"The Earl goes on to say, 'It appeared clear from this that there was no chance of our being able to maintain any relations of amity with the Ti-pings; and as they seemed determined to destroy us, all that we could do was to protect our trade and the lives of our merchants.'
"It is not to be expected that we can be on terms of amity while we make Shanghae the arsenal of the Imperialists, and carry out our intervention on the principle by which it has hitherto been characterized.
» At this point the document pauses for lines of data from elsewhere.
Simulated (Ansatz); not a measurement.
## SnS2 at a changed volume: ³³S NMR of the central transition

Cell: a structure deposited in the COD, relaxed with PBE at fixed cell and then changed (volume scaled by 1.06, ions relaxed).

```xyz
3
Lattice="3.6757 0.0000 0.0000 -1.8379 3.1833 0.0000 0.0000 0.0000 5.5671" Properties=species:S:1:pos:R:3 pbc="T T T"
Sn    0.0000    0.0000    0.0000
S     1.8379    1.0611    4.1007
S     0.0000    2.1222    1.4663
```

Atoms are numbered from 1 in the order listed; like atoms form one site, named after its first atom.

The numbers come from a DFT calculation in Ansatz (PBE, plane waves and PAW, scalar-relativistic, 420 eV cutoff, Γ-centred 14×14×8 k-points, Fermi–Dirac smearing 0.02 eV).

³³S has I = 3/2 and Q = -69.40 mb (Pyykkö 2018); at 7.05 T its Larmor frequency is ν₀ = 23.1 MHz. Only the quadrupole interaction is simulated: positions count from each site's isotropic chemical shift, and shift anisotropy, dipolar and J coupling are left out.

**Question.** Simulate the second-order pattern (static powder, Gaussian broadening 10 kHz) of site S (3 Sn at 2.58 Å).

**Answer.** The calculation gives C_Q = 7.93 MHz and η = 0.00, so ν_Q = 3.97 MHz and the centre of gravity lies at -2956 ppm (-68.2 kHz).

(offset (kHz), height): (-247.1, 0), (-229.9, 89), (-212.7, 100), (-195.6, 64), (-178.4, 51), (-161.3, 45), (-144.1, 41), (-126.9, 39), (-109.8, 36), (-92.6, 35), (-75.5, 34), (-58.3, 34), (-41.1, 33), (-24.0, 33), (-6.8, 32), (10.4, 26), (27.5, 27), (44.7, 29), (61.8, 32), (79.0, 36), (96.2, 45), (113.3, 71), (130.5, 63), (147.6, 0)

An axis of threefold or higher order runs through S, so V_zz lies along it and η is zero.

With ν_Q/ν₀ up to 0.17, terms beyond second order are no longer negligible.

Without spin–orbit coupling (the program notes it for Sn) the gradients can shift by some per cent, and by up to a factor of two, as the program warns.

"A most disgraceful affair took place the other day. Nine young gentlemen, members of the Shanghae Mounted Volunteer Corps, went out one afternoon with Captain Borlase, of H.M. ship Pearl, and a party of men, to reconnoitre. They came on a number of Ti-pings, who on seeing the horses, immediately threw away their arms, and ran off half naked. Captain Borlase gave the order to pursue and to give no quarter.[33] These young gentlemen accordingly amused themselves that afternoon in cold-blooded murder, and their captain distinguished himself, it is said, by the chivalrous action of killing a man lying badly wounded on the ground. One of the number, a young friend of mine, I am glad to say, refused to obey the order he received. I say that if H.M.'s officers are to be permitted to give such brutal orders, the sooner we cease to talk of Ti-ping cruelties and the savageries of General Butler the better.... A cry has been got up about the cruelties of the Ti-pings, for want of a better war-cry, and our people are taught to illustrate Christianity by the perpetration of cruelties, considering our lights, infinitely more atrocious. The conduct of the Ti-pings, notwithstanding all the provocation they have received, towards foreigners who have had to enter their lines on business, contrasts in their favour with our conduct to them.
"From Captain Osborne's appointment, I infer that my friend Lay has been entirely Imperialist in the advice he has given the Government.
"I regret that Osborne should have taken such an appointment, and that Government should have sanctioned it.
"I regret still more that Palmerston should be making what I consider such a grave mistake on this question, and that is one of the main reasons why I write these letters. Another is that I am convinced our present policy will be detrimental alike to British interests, and to the interests of the Chinese people."
We have seen that Messrs. Jardine and Matheson pronounced the policy of their Government "suicidal." We have now noticed the important evidence of another of the principal merchants, in whose interest it was alleged to be necessary to slaughter the Ti-pings. The British Parliament was persuaded by fallacies, and the "Vampyre" fleet was made ready and sent to China, while the British people were led into the belief that it was organized merely to act against Chinese pirates, the Government organs representing the Ti-pings as "attempting to force a way to the sea coast, where they hope to take to the amphibious life a Chinaman always loves, and prowl at sea or penetrate the inner waters as necessity or opportunity may tempt or dictate." This, and innumerable similar fabrications, are perfectly astounding by the depth of their untruth and the total absence of any foundation. The above-quoted statement is only surpassed by another in the same article of the same newspaper:—"It is, however, the people of China who have broken the force of the Ti-pings, and it is under the dread of their terrible reprisals that the Ti-pings are now attempting to force a way to the sea-coast"!!!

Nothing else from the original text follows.